Genet v. . Davenport

60 N.Y. 194 | NY | 1875

The plaintiff sought to establish an interest in and title to two parcels of land, the one containing 234 acres, and the other fifty-two acres, and to compel a specific performance of a contract for the sale to the defendant Ketchum of 110 acres, embracing a part of both tracts. The title to both parcels had become vested in the defendant Davenport; that to the larger tract by purchase at a public sale, on the foreclosure of a mortgage to the State, and to the smaller, by deed from Ketchum. The plaintiff had been the owner in fee of the large parcel, and claimed that the sale on foreclosure was irregular and illegal, and had been procured by fraud and collusion on the part of, and between Ketchum and Davenport. He held a contract for the purchase of the fifty-two acres and assigned the same to Ketchum at the time of making the contract to sell him the 110 acres; and with a view to consummate that sale, Ketchum paid the amount due on the contract, and took a deed to himself, and conveyed to Davenport.

The action was tried by a referee, who dismissed the complaint as to Davenport, with costs. He adjudged the plaintiff entitled to the fifty-two acres as against Ketchum, but decided that Davenport was a bona fide purchaser without notice of the plaintiff's equity, and gave a money judgment against Ketchum for the value of the plaintiff's interest. The plaintiff appealed to the General Term of the Supreme Court from the whole judgment, and Ketchum appealed from so much of the judgment as was against him.
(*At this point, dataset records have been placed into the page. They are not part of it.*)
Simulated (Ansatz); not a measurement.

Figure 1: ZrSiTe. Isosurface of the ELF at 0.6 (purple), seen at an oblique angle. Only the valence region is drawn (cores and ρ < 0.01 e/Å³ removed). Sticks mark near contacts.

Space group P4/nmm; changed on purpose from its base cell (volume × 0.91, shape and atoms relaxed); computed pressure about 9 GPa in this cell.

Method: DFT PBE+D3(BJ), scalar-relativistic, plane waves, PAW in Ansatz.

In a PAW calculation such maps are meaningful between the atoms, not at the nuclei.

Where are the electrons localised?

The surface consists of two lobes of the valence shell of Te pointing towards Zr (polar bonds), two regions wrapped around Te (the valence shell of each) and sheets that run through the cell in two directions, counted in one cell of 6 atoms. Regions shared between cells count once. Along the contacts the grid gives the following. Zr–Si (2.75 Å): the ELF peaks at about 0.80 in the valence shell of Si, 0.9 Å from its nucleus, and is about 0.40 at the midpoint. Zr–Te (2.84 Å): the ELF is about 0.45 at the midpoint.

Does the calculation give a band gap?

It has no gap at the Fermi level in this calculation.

The Supreme Court modified the judgment as to Ketchum and the fifty-two acres, and instead of a personal judgment against Ketchum, charged the land in the hands of Davenport *196 with the plaintiff's equities and gave to him the right to redeem the same from Davenport upon paying the amount equitably due thereon as between the plaintiff and Ketchum, the court holding that Davenport was not a bona fide purchaser as against the plaintiff. The court affirmed the residue of the judgment.

Davenport appealed to this court from so much of the judgment as gave to the plaintiff the right to redeem the fifty-two acres and entitled him to a deed on paying the amount specified in the judgment. The court affirmed the judgment.* The plaintiff then appealed from the whole judgment of the Supreme Court, and the appeal was dismissed on the ground and for the reason that it was too broad; that the plaintiff could not question that part of the judgment which had been affirmed here and on his motion. The present appeal is in a different form and presents a different question.

The plaintiff has now appealed from the whole of the judgment which was not modified or reversed by the General Term; that is, from that part which did not come before the court on the appeal of Ketchum.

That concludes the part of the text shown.